James Simpson
Name | James Simpson |
Corps | Northamptonshire Regiment, 6th Battalion |
Rank | Private |
Service No. | 15148 |
Date of entry | 25 July 1915 |
Date of death | 4 June 1917, killed in Action |
Memorial/ Grave | C2 Rookery British Cemetery, Heninel |
James Simpson was one of seven children born to Francis William Simpson and his wife Annie nee Goulding of Mill Road, Cottingham. Annie was from Stroud in Gloucestershire.
The extended Simpson family had lived in Cottingham since the early seventeenth century. Many of the male Simpsons were stone masons but James’ father Francis and grandfather Thomas were both gardeners.
Unusually, two of James’ female relatives also appeared in the census as gardeners in their own right. In 1841 his widowed great grandmother Sarah occupied a cottage in the grounds of Bury House and was listed thus; her unmarried daughter Eleanor (James’ great aunt) was listed as a gardener into the 1860s when she was running the business from the Garden House in Mill Road.
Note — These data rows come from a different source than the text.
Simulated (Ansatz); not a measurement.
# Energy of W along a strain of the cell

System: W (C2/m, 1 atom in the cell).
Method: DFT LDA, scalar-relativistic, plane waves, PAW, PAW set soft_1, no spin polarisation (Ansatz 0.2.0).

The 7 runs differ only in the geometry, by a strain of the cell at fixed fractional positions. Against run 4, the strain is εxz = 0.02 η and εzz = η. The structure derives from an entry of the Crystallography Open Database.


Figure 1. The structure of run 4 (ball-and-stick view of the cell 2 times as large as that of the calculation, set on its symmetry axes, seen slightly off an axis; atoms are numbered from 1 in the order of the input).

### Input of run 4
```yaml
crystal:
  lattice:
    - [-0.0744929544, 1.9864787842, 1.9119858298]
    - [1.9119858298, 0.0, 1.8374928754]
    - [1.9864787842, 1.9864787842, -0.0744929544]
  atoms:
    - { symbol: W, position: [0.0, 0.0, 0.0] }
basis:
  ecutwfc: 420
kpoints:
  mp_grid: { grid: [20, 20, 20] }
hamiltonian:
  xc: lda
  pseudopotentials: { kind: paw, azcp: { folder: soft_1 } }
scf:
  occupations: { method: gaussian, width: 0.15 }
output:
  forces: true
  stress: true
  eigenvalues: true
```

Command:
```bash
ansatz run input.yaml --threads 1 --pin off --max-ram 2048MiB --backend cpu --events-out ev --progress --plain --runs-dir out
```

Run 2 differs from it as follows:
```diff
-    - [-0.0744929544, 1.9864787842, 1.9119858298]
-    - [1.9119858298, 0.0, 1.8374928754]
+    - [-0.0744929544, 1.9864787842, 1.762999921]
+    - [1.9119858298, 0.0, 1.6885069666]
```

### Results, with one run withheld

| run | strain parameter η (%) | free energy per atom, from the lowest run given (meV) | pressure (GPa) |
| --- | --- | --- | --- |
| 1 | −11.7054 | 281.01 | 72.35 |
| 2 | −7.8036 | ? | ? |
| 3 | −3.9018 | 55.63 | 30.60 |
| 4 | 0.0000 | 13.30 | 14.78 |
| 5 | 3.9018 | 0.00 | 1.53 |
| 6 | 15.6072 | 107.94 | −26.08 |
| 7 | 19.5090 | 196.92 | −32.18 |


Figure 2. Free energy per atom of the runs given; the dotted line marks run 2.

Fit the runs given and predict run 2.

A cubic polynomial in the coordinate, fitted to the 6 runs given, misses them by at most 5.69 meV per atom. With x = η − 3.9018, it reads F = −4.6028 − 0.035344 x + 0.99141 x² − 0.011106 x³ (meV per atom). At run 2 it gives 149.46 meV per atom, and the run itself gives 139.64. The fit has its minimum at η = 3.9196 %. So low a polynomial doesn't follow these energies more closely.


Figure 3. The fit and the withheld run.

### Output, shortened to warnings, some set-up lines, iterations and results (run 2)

Thomas Simpson and his wife Jane nee Groocock, a distant relative of Harriet, mother of George Lewin, had moved from Water Lane to the Garden House by 1871, probably after Eleanor’s death in 1866. Francis was their only child and continued to live there until at least 1911.
James was born in1883, his parents’ fifth child and third son. His brothers, Edwin and Alfred, died in 1910 and 1911 respectively leaving James, an ironstone worker, his eldest brother Thomas who was a stoker on the railway, and three sisters. Their mother Annie died in 1907.
James enlisted as a volunteer on 25 July 1915 and joined the 6th Battalion, Northamptonshire Regiment which was under the command of Colonel George Eustace Ripley of Bury House. William Claypole of Cottingham, Arthur Edmund Chambers (son of Samuel Chambers and cousin to Thomas William Chambers) and Joe Goode of Gretton were also in this Battalion.
The 6th was raised in September 1914 as part of Lord Kitchener’s 2nd New Army and landed in France on 26 July 1915. It formed part of the 54th Brigade in the 18th (Eastern) Division and spent the first winter in trenches at Suzanne and Fricourt on the Somme, three miles east of Albert. The Battalion was under constant heavy enemy bombardment and also in peril from the many landmines the Germans had laid there. A shortage of ammunition limited what retaliation the British troops could attempt. Their situation worsened in December when the Germans threw more than 2000 shells, many of them teargas.
In 1916 the 6th joined the 12th Middlesex in capturing Trones Wood, largely in hand to hand fighting on 14 July, and then took part in the capture of Thiepval. Casualties in both actions were very heavy and included Col. Ripley. Afterwards the 6th remained in trenches in the Albert area over the winter.
In February 1917, in exceptionally severe weather, the 6th fought towards Grandcourt and thence to Thiepval, pursuing the Germans as they fell back to the strong defences of the Hindenburg Line to the North East of Arras. In April the British went into battle in support of the French army in the Arras Offensive. Initially the attack failed. Following the Battle of Cambrai in which losses were around 4000 men a day, many of the French troops mutinied and the British army took over the lead. From 3-4 May the 6th Battalion fought in the 3rd Battle of the Scarpe (a phase of the Arras Offensive) where the 18th Division was under the command of General Allenby.
The Arras Offensive was over by 16th June, by which time James was dead. He was reported as killed in action on 4 June and is buried in the small Rookery British Cemetery, Heninel, along with thirteen other soldiers from the 6th Battalion who died in early June. Heninel is a small village ten kilometres south-east of Arras, within the zone covered by the Offensive.
Rookery British Cemetery is just outside the village near the road to Fontaine-les-Croisilles (Hubert Prest Stokes had died following fighting there a few weeks earlier). It holds fifty five First World War burials, all but one identified. Heninel had been captured by the British that April and the small cemetery, named from a group of trenches there, was begun shortly afterwards. It would seem possible that James and his fellow soldiers were fighting in these trenches when they were killed.
James was survived by his father Francis who died in 1933 aged eighty seven.